5 Self-Defense Moves That Could Save Your Life Anything Goes

Consider this part of your travel insurance. 

Having the freedom to travel the world and meet new people has got to be one of the best things about being alive. However, you only have to take a cursory glance at news headlines to know we live in troubled times. Going abroad and venturing into unfamiliar places can be scary, and even dangerous. But does that mean we stay home all day cowering in fear?


With the appropriate skills and know-how, you should feel more confident stepping out into the world. We find out more from Qin Yunquan, self-defense expert and CEO of Kapap Academy.

“Unlike in sporting contexts, training for street attacks includes three contexts to prepare for: the Pre-conflict, the Conflict, and the Post-conflict stage.  In the Pre-conflict stage, we should always try to use verbal defensive skills to de-escalate while remaining watchful for sudden attacks or the drawing of a weapon like a knife.  We recommend the use of covert defensive stances such as the ‘thoughtful look’ or the ‘praying hands’.

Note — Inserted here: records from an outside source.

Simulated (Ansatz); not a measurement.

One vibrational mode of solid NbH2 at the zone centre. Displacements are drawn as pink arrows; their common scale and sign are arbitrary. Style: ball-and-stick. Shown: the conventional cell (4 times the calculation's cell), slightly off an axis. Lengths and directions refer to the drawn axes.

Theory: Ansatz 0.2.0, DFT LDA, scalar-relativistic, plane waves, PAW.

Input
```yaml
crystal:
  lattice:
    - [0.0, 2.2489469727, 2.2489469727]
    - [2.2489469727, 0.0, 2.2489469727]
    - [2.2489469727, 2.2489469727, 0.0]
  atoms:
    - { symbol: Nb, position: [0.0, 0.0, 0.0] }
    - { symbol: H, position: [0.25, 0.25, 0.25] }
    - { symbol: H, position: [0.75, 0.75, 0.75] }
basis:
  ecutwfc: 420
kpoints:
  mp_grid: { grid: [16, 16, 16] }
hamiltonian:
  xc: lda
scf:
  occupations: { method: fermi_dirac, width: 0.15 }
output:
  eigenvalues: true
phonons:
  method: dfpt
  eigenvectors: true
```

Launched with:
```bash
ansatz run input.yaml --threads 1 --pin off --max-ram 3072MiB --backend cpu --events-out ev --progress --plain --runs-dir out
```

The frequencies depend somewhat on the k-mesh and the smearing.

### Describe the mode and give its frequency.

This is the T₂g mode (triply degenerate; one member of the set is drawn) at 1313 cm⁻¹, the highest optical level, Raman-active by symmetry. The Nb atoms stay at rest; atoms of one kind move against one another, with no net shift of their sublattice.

In the conflict stage, you need to use enough physical self-defense to stop or ward off the attack, counter attack, and then get away as quickly from danger.  The goal here is to keep yourself safe from any bodily harm while creating the opportunity to escape.

By staying mindful of the post-conflict stage, which is the possibility of facing legal ramifications for your self-defense actions, we ensure we do not use excessive force beyond what is legally permissible.  For example, in a knife attack, under the law, we should resort to disarming the attacker and use some physical force to subdue the individual.  However, once the knife has been removed, the law does not permit us to use the knife to stab the individual after disarming him.”

Ready to dive into the 5 tactics that could save your life?

1. De-escalation/Covert defensive stances (pre-conflict)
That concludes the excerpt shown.